ONE of the challenges of forming a government in Pakistan is that no sooner have you assumed office than you realise you will have to go to the IMF. This government experienced this realisation, as did the previous government, and many more before them. At first one resists. After all, it is not easy to implement the unpopular measures required by the IMF. Further, there is the perception that a country’s sovereignty is compromised by acting on the dictates of another organisation.
The resistance is not unfounded. The history of IMF programmes is associated with subsequent changes in governments after unpopular measures are implemented. And this is not just the case with developing countries. During the European debt crisis in 2010-12, several European countries, including Greece, Ireland and Portugal, were forced to go to the IMF. In most cases, the government that implemented the unpopular provisions of an IMF programme lost the subsequent election.
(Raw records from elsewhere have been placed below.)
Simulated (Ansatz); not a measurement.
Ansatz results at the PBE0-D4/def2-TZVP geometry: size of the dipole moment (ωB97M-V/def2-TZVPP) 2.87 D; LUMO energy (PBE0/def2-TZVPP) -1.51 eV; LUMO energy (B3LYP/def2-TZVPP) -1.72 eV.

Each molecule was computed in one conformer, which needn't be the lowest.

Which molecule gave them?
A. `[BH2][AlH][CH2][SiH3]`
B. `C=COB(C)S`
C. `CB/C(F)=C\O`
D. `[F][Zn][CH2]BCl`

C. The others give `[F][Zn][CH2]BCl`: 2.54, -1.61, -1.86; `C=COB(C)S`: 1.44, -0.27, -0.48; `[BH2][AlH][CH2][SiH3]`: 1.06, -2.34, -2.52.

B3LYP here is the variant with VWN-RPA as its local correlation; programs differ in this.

Is there another way for a government to do the needful to restore stability, minimise the loss of popularity and also not compromise on self-pride by calling in the IMF? There are lessons that can be learnt from the Philippines, a developing country with striking parallels to Pakistan. The Philippines, like Pakistan, relied heavily on overseas remittances. Owing to fiscal profligacy and energy sector issues it had to repeatedly go to the IMF and in 2002 it was classified, in IMF jargon, together with Pakistan and a few other countries, as a ‘Prolonged User of IMF Resources’.
In 2005, the Philippines faced a fiscal and balance-of-payments crisis similar to the ones repeatedly faced by Pakistan. Its government debt had risen to 71 per cent of GDP by end-2004, its fiscal balance had deteriorated by several percentage points of GDP over previous years, and its foreign exchange reserves had fallen to below five months of imports. At that time, I was heading the IMF office in the Philippines. We worried about the toll that a crisis would take on the economy and poverty levels. We also worried that the authorities might delay calling in the IMF during which period the problems would grow and require tougher measures to address them. At the heart of the matter was raising petrol prices and taxes to cover a gaping fiscal hole, measures that would undermine the popularity of the president.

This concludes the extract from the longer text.